Susan Barrett Merrill
I am a weaver who creates fiber sculptural masks, based on a technique given to me in a dream. My work is intuitive. I don’t preconceive designs; I look at the colors and textures of yarns I have spun from Maine island sheep and dyed with plants from my garden. As I begin to work, I arrive at some comfort with a visual rhythm or a color combination and that begins to influence the development of the design. As I continue, repetition in basic patterns may play out, or a variation that feels right at a certain point in the process of building the face. The finished face is a mystery waiting to show itself in three dimensions.
The warp-pulling and shaping that bring the face into being don’t solve the mystery. The face itself contains character and an energy, and the mystery remains. Who is this being? I know it came through my hands, from my preferred kind of wool, spun raw from the fleece, and I know I grew or collected the plants that gave their essential colors to the yarns, and I know the face will only be happy in a certain kind of headdress or felted surround.
I know that many people who view the finished work feel a sudden deep connection with a being that feels alive in front of them. Viewers have told me, sometimes with tears, that they feel a spirit enlivening the face, and that they feel this being speaks to an inner place in them. This kind of response is a privilege for me as an artist: something I didn’t deliberately put into my work connects deeply with something in the viewer.
Why, if my work connects so strongly with viewers, do they not more often purchase it? The emotional connections I have seen take place seem to be a completely new and unexpected experience.
Perhaps it is that the work is fiber, an ephemeral form that cannot last forever. Perhaps it is that this work is almost its own genre – masks woven flat and pulled into three dimensions, with extravagant felted coronae are difficult to categorize in people’s minds. Perhaps this in turn is complicated by the West’s fraught relationships with artwork that is a mask: masks are for collecting as indigenous cultural emblems, primarily from Africa, Southeast Asia and the Americas, or else are for Mardi Gras or Halloween. There is little space in between.

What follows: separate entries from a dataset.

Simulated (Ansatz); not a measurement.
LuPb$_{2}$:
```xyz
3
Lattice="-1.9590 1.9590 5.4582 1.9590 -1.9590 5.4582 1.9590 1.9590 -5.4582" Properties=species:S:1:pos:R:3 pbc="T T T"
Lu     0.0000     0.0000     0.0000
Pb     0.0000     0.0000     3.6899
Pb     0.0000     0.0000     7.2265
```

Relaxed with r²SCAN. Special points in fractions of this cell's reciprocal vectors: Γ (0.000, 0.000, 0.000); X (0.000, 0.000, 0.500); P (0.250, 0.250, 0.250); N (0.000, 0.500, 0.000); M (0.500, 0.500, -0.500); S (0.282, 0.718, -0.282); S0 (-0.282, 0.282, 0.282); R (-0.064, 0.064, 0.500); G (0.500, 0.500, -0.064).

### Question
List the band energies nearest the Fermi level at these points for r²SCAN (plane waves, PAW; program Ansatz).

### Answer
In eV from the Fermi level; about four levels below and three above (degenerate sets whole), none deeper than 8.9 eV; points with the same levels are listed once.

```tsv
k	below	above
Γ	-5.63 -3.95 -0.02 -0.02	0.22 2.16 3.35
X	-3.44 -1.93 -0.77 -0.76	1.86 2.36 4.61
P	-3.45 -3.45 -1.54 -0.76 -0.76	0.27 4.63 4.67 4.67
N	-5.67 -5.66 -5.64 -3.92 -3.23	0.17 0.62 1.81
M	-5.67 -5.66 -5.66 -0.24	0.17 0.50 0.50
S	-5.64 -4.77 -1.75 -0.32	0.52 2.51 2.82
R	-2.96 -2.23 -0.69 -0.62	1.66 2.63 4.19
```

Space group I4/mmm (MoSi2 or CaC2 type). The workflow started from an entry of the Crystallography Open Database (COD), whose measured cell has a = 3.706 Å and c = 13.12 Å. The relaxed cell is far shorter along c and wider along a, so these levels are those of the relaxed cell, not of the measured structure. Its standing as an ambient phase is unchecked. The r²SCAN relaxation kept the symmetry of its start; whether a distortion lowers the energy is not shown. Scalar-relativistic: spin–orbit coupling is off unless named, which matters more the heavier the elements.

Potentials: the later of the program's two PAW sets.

I am looking for galleries and collectors bold enough to make a place for masks that are original, as painting and sculpture are original, not based on indigenous history or valued for their cultural connection. My large body of work has arisen from my need to do it. Its origin in a dream makes it my own.
There are historical design techniques with long traditions in the weaving (weft wedging, soumak knotting, kilim-like patterns) and in the felting, such as couched shapes and layered applique. I pursue an ancient art, and I believe these techniques and patterns make up part of the palette of fiber artists of the world.